What do you do when you get a bunch of files like this from a zipfile?
Back story: I have been tasked with collecting everybody’s Chinese assignments for this semester. I didn’t even do that part yet (I really should); first the girl who handled last semester’s assignments had to pass on the files she collected to me, and I unzipped the attachment to reveal these file names.
Well, I thought, no big deal, I understand Unicode (somewhat), I’ll just do something like decode them as latin1 and re-encode them as UTF-8, right? Or maybe Big5? In fact, maybe python-ftfy
will just automagically fix it for me; I’ve been waiting for a chance to use that, like the dozens of other things on my GitHub star list…
I wish.
ftfy did nothing to the text. Also, UTF-8 was not high on my list because the filenames strongly suggested a double-byte encoding. By eyeballing the filenames and comparing them to the organized naming scheme of some other files that had, thankfully, survived the .zip intact, I noted that every Chinese character had replaced with two characters, while underscores had survived unscathed. It was a simple substitution cipher with a lot of crib text available. So that rules out the most common UTF-8, but it gives me a lot of information, so this can’t be hard, right?

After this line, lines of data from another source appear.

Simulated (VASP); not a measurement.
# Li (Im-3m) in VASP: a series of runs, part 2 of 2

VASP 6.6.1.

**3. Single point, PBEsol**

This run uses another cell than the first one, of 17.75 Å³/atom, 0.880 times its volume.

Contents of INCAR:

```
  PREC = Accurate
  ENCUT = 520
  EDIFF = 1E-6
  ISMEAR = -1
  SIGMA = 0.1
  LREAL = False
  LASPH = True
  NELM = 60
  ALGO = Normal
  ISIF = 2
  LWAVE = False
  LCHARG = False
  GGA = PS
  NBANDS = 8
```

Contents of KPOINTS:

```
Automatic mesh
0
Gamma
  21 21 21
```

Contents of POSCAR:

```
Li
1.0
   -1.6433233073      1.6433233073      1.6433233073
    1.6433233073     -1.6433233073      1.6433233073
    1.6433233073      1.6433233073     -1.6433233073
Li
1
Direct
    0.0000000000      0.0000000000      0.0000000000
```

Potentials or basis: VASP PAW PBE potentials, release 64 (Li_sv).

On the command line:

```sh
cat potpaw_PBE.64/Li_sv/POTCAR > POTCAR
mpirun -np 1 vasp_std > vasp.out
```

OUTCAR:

One of the files that I knew belonged to me came out as such, according to Python’s os.listdir
:
'i\xcc\x81\xc2\xaci\xcc\x82a\xcc\x8aa\xcc\x82\xe2\x88\x82_e\xcc\x80Wn\xcc\x83n.pdf'
After codecs.decode(_, 'utf_8')
we get:
u'i\u0301\xaci\u0302a\u030aa\u0302\u2202_e\u0300Wn\u0303n.pdf'
Attempt at UTF-8 rendition: í¬îåâ∂_èWñn.pdf
That’s really weird; those codepoints are kinda large, and there’s a literal i
at the start, and it doesn’t look at all like the two-characters-for-one pattern we noticed from staring at the plaintext. Oh, they’re using combining characters. How do we fix that?
Fumble, mumble, search. Oh, I want unicodedata.normalize('NFC', _)
.
u'\xed\xac\xee\xe5\xe2\u2202_\xe8W\xf1n.pdf'
Attempt at UTF-8 rendition: í¬îåâ∂_èWñn.pdf
Although the byte sequences are totally different, they look the same, which is the point. holds up fist This… is… UNICODE!!!
Anyway, the code points in the normalized version make more sense. Except for that conspicuous \u2202
or ∂
, of course. Indeed, although it looks promising, if we now try e.g. codecs.encode(_, 'windows-1252')
we get,
UnicodeEncodeError: 'charmap' codec can't encode character u'\u2202' in position 5: character maps to
One can get around this by passing a third argument to encode
to make it ignore or replace the invalid parts, but the result of the first couple of codepoints, after further pseudomagical decoding and encoding, is still nonsense. Alas.
I continued to try passing the filenames in and out of codecs.encode
and codecs.decode
with various combinations of utf_8
and latin_1
and big5
and windows-1252
, to no avail.
Then I did other stuff. Homework, college forms, writing a bilingual graduation song, talking to other dragons about 1994 video games, and did I mention I started taking driving lessons now? Yeah. That sort of thing.
Around that last thing, I asked the previous caretaker and learned that the computer she collected these files had a Japanese locale. So I added shift_jis
and euc_jp
to the mix, but still nothing.
I later tried unzipping it with unzip
from the command-line — the results were even worse — as well as unzipping it from a Windows computer — even worse than the command line.
So the problem remained, until…
The resolution is very anticlimactic; it took me half a week to think of getting at the files programmatically straight from the zip archive, instead of unzipping first. Python spat out half the file names from the zip file as unicode
and the other half as str
. From there it was easy guessing.
There were still three file names that failed, but they were easy to fix manually.
I’m not sure why I eventually decided to blog about this anymore, honestly. Especially compared to my 12 other drafts. Oops.
ETA: I thought this script would be a one-trick pony but, amazingly, I ended up using it again the day after, this time withBig5
after I copied some files to a Windows laptop, converted them to .pdf, and sent them back in a .zip.
ETA2: This script came in handy again after I copied a zip file to an Ubuntu desktop computer with an actual CD drive so I could burn everything to a disc!